My first touchscreen phone wears Prada: literally.
Its designer and its swish with a Prada logo on the phone, a Prada leather protective case and in a Prada box; that these days serves as a jewellery box for me. Not that I brought it because of its designer labels but because of its amazing features.
LG KE850 Prada Silver was a touch screen phone, the first mobile phone with a capacitive touchscreen and no need for a stylus, with an amazing main Screen Size and Resolution of 240 x 400 pixels, 3 inches.
The touchscreen automatically adapted to whichever application you were using and meant there was no need for buttons, just 3 small slim ones at the bottom of the phone, leaving maximum space for the impressive 16 million color LCD display.
As the first touchscreen phone of its kind, it was not only my first touch screen phone but anybody who brought it, and yet it was not expensive at all even at its time of release in January 2008.
The camera was a step up from my first flip phone the Razr at 2 mega pixels with a built in flash, video capture also and a SD memory card slot that meant a lot of the photos of the first 2 years of my daughters life were taken on my phone.
The LG Prada Silver weighed 85 grams and was 98.8 × 54 × 12 mm thick; or should I say thin. It had no need for a slide out QWERTY keyboard like its predecessor; it had a virtual one.

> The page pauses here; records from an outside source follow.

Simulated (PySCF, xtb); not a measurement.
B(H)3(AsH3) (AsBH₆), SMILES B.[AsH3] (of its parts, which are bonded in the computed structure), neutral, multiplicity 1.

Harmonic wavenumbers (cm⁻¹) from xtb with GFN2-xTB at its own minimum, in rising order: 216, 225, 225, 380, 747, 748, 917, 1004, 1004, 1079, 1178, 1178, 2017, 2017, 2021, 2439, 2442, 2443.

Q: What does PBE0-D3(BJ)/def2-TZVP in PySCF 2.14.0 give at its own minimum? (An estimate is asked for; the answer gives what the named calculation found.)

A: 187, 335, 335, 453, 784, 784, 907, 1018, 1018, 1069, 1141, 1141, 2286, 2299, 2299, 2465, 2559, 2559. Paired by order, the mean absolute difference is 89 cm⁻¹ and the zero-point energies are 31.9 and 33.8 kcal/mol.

The QWERTY keypad was a winner for me and a feature I had never had on a phone before. If you loved texting and browsing the internet this was the phone for you, which makes sense because it came from ‘Phones 4 U’
It was also an impressive mp3 player and a radio feature, which by the time of its release was starting to become a standard feature for the latest most expensive model phones.
When I took the phone to america with me on vacation in 2008 it impressed everyone who saw it, the popular phone of choice being a sidekick with a QWERTY keypad but without touch screen capabilities.
LG claimed that the iPhone stole its design from the Prada phone and I have to say it was a great prelude to my first iPhone, a sturdy phone that is still intact and working to this day.